On Thursday, the Centre told the Supreme Court that no coercive action will be taken for now against the beneficiaries under the Roshni Act, reported LiveLaw.
The Solicitor General made the submission before a bench headed by Justice N V Ramana during the hearing of petitions filed against the High Court verdict by persons who claimed to be lawful leaseholders. The bench that also comprised Justices Surya Kant and Aniruddha Bose, adjourned the hearing of the petitions to the last week of January.
Meanwhile, the top court urged the High Court to consider the review petitions against the October 9 judgment on December 21. The SC observed that the pendency of the instant SLPs will not come in the way of any petitioners approaching the High Court in review.
Solicitor General Mehta told the Court that the State government could not come in the way of common people or those who are lawful occupants. “There is no question of that. But land grabbers cannot be spared,” he said, reported the news portal. Justice NV Ramana then asked whether an order directing no coercive action be taken during the pendency of the proceedings can be recorded.
The Solicitor General assured the Court at this juncture that no such order was necessary. “We have nothing against anybody and illegalities have to be punished. A lot of confusion in this matter though,” said Justice Ramana.
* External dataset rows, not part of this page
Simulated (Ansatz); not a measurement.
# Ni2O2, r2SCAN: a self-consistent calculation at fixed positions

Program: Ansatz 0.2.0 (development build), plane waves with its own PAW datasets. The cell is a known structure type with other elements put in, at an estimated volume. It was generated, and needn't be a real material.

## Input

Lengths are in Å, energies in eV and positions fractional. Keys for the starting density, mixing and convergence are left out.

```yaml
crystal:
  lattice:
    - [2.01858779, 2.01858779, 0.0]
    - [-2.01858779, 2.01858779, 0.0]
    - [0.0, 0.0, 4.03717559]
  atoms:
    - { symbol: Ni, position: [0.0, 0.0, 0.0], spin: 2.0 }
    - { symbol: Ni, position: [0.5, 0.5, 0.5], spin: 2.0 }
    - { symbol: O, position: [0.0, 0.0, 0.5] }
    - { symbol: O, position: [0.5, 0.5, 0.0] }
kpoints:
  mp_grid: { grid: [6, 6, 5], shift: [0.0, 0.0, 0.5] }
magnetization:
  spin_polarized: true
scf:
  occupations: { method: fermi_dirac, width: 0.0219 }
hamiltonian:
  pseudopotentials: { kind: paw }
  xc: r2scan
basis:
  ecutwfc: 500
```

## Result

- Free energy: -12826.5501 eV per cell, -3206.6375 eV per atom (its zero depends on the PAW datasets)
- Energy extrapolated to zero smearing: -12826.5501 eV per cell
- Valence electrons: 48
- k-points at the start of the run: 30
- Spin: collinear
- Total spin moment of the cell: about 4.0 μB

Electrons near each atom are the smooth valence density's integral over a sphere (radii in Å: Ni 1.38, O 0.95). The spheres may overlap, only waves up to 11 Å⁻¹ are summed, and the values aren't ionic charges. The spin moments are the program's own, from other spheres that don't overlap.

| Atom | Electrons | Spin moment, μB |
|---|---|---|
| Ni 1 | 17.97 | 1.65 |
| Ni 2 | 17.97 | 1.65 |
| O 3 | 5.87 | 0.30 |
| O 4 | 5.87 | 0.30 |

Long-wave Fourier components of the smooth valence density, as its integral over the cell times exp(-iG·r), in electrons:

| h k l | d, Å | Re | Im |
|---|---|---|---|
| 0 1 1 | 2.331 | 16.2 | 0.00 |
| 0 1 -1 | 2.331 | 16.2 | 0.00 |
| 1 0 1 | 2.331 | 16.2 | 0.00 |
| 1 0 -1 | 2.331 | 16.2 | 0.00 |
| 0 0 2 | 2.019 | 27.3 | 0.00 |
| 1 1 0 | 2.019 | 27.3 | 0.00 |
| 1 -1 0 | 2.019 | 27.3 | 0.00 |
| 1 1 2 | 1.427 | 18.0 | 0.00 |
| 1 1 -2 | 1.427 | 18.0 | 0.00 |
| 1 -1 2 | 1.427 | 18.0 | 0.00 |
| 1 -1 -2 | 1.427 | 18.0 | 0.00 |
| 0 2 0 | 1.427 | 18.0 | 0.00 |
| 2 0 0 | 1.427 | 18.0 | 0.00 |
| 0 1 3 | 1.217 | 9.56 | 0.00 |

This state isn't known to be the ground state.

“I am before your lordships, No order is necessary My Lords,” Live Law quoted Solicitor General saying.
“You will not take any action?” said Justice Ramana. Solicitor General replied: “I am here before My Lords, no order be recorded.”
Roshni Act, which has been declared as unconstitutional by the Jammu and Kashmir High Court in October, is the popular name for the ‘Jammu and Kashmir State Land (Vesting of Ownership to the Occupants) Act, 2001’, which regularized the encroachments and unauthorized occupations on public land till 1990 on the occupants paying the market rates prevailing as on that year.
Senior Advocate Mukul Rohatgi appearing for one of the petitions then told the court that the Solicitor General’s submission was good enough. “The SG says that no coercive action be taken,” Justice Ramana. “That’s good enough for us,” replied Rohatgi.
Petitioners represented by Rohatgi submitted that the High Court struck down the Act in a PIL without hearing the actual land allottees.